Editor’s note: I Follow is all about ESPN employees on Twitter: what they tweet, whom they follow and how you can interact socially with anyone and everyone.
X Games 17 host Sal Masekela is no stranger to action sports.
An avid snowboarder, surfer and skateboarder himself, he has reported on the X Games since 1999.
X Games 17 runs Thursday through Sunday in Los Angeles.
Before they begin, host Masekela gives us an inside look at his Twitter activity.
He offers his thoughts on his X Games experiences, collaborating with his father at the 2010 FIFA World Cup, and playing himself in an animated film.
Twitter handle: @SalMasekela
ESPN Job: X Games host and commentator
FR: Who is the most exciting person following you on Twitter and why?
Masekela: Morgan Spurlock (@MorganSpurlock). One of the important documentarians of our generation thinks I’m somebody worth listening to…in 140 characters or less.
FR: As a host and sportscaster, why is it so important for you to connect with fans via Twitter?
Masekela: My job affords me a pretty amazing behind the scenes life. Twitter allows me to share the backstage pass with the fans.

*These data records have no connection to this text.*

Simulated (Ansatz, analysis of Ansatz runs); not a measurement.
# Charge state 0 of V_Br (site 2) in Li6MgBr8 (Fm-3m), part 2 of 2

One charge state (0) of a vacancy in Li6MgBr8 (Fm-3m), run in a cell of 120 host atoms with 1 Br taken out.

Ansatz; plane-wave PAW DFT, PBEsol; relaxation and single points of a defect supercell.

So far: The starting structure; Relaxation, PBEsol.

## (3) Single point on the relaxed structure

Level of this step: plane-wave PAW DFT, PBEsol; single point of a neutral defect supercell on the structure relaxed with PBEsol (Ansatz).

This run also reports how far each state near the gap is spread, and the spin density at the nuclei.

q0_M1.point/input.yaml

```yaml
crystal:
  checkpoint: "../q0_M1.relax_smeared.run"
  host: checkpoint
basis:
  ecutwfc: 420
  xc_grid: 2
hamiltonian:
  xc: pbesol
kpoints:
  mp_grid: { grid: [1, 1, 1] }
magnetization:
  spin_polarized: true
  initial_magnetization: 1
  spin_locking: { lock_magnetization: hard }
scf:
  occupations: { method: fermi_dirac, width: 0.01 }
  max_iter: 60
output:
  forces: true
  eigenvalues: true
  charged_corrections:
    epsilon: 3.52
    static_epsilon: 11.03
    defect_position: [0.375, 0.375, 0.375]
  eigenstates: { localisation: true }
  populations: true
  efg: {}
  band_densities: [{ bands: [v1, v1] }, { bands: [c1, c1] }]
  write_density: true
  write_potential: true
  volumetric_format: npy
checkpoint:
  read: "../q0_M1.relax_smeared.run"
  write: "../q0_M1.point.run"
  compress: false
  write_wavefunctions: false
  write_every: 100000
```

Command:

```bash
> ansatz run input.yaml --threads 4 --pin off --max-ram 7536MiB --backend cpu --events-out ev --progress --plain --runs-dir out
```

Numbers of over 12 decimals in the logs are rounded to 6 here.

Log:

FR: What topics do you like to Tweet about?
Masekela: A plethora: Pop culture, politics, surfing, current events, snowboarding, skateboarding, music, my personal victories and mass frustrations.
FR: As an athlete, if you had a chance to participate in an X Games event, what would it be and why?
Masekela: Skateboarding Big Air. Only an elite group of humans on this planet will ever know what that feeling is like. Sadly, my addiction to life will prevent me from ever making that list.
FR: Can you explain your Twitter profile picture? Is that of you as a young boy?
Masekela: It’s a picture of my mom cornrowing my hair as a 2-year-old.
FR: You have been involved with the X Games since 1999, starting as a snowboarding sideline reporter, what has been your most memorable experience throughout the years?
Masekela: The Tony Hawk Gigantic Skatepark Tour 2000-2002: aka the Golden Years.
FR: What X Games host city has been your favorite and why?
Masekela: Philadelphia. Love Park and regularly getting to see The Roots perform in local Philly bars….priceless.
FR: Last year, you collaborated with your father [musician Hugh Masekela] on a 10-part series documenting your experiences through South Africa which debuted during the 2010 FIFA World Cup coverage. What was the experience like touring and exploring through your father’s homeland?
Masekela: It was once in a lifetime. Road tripping with my father through the country he was exiled from for 30 years and taking the world along for the ride, was a beautiful thing. To be able to give a western audience a true sense of place as to how diverse and beautiful South Africa and its culture really are, was both humbling and an honor.
FR: Music and musicians is a topic you frequently tweet about. What are your favorite genres of music and how big of an influence is your dad on your musical tastes?
Masekela: I have a wide palate of musical tastes. My playlists are everything from ’70’s West African Hi-Life to Brazilian Classics to Radiohead to Wu-Tang Clan to Kanye West to Norah Jones. I grew up in jazz clubs as a young kid in the late 70’s and 80’s and toured with my father on Paul Simon’s Graceland Tour as a teenager, so my dad is a major influence on a lot of my tastes. He also insisted that I learn to play music at an early age and keep both an open ear and mind. Therefore, you can also expect me to be the first guy in the pit at a Rage Against the Machine concert.
FR: Your tweets reveal that you are involved in changing many of the social issues plaguing the world. As co-founder of Stoked Mentoring, how did the idea come about to combine life skills with action sports to help disadvantaged youth?
Masekela: Action sports have directly affected the person that I am today. The perseverance needed to progress, the constant challenge of new environments, understanding that we as humans are deeply connected at our core — these are all lessons that action sports have taught me. When those lessons began to translate into professional success, I started to wonder how perhaps these same lessons could make a difference in young people lacking opportunities to succeed. In 2005, I met a young man named Steve Larosiliere who had a similar vision and a deep background in both the non-profit and mentoring worlds. We combined our abilities and Stoked Mentoring was born. Now in it’s sixth year Stoked is dedicated to human development through the principles of action sports. You can learn more at stoked.org.
FR: You played yourself in the animated movie Surf’s Up as a penguin announcer. If you could be any animated character who would you be?
Masekela: Uncle Ruckus from The Boondocks.